The Indian Conservative Praise for the Book In The Indian Conservative - photo 1

The Indian Conservative

Praise for the Book

In The Indian Conservative Jaithirth Rao makes an engaging case for why conservatism in which he includes moderate Hindu Nationalism is necessary for India. This is not a book that strives for balance. Rao is opinionated, with favourites in the pantheon of Indian leaders and intellectuals, as well as pet hates. It is, however, an important and erudite contribution to the debate as we ponder the future of India.

Raghuram Rajan

Ever since the British came, thinking Indians have been questioning how to modernize our tradition. Indians are conservative by nature, but can we tap into our rich roots to create a modern, conservative political identity? And can we achieve this without dividing ourselves or adopting majoritarian positions? Are there mystic chords of memory that bind us and make us a nation? Read this absorbing book for answers. Even if you disagree, it will make you think.

Gurcharan Das

Classical Indian Conservatism has been a political and intellectual orphan for nearly five decades now. It has been defined purely in religious terms, following the lazy new definitions of the Left and the Right. Jaithirth Raos book fills that very important gap and rekindles a debate dormant for too long. His is among the very few minds today that still combine modern rationalism with ideological conservatism and free economic thought. He is making a civil argument that the Right need not be synonymous with evil.

Shekhar Gupta

The Indian
Conservative

A History of
Indian Right-Wing Thought

Jaithirth Rao

The Indian Conservative A History of Indian Right-wing Thought - image 2

JUGGERNAUT BOOKS

KS House, 118 Shahpur Jat, New Delhi 110049, India

First published by Juggernaut Books 2019

Copyright Jaithirth Rao 2019

10 9 8 7 6 5 4 3 2 1

The views and opinions expressed in this book are the authors own. The facts contained herein were reported to be true as on the date of publication by the author to the publishers of the book, and the publishers are not in any way liable for their accuracy or veracity.

P-ISBN: 9789353450625

E-ISBN: 9789353450632

All rights reserved. No part of this publication may be reproduced, transmitted, or stored in a retrieval system in any form or by any means without the written permission of the publisher.

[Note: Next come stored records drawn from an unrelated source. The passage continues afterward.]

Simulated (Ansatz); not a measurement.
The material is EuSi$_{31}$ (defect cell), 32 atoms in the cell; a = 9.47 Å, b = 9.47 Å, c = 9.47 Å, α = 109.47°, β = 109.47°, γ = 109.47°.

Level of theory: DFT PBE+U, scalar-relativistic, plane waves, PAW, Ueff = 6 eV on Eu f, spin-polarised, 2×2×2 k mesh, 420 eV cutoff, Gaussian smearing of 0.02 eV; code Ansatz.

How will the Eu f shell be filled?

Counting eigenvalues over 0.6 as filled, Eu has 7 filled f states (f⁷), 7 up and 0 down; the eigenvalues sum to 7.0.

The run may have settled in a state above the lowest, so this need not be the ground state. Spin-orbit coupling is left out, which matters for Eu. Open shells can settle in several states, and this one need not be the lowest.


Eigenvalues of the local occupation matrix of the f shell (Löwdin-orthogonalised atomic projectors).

Typeset in Adobe Caslon Pro by R. Ajith Kumar, Noida

Printed at Thomson Press India Ltd

The Conservative is put on this earth in order to conserve the best part of his or her inheritance. In that spirit, I dedicate this book to my grandfather Coimbatore R. Raghavendra Rao, who was a lifelong scholar and aficionado of the divine Tirukkural, which has to be one of our finer legacies, worth preserving and learning from

Contents

There is an ancient tradition of right-wing thought in India, which I call conservatism. The BJP and the RSS, popularly seen as synonymous with the right-wing point of view, are offshoots of this school of thought, and though there are many similarities, there are many divergences too. I have used the word conservatism throughout the book so as not to confuse the reader.

The objective of this book is to explore and position the philosophical underpinnings of modern Indian conservatism, as well as to present contemporary courses of action in five distinct spheres: the economic, the cultural, the social, the political and the aesthetic. While no such attempt can possibly cover everything comprehensively, here is an attempt at a wide-ranging examination. Indian conservatism has received scant attention from academia and rarely gets media attention except in its most caricatured form. Its relationship to indigenous intellectual sources going back to antiquity and to Western traditions that are derived from the work of the eighteenth-century English philosopher and public figure Edmund Burke have rarely been seen as worth analysing or understanding, let alone celebrating.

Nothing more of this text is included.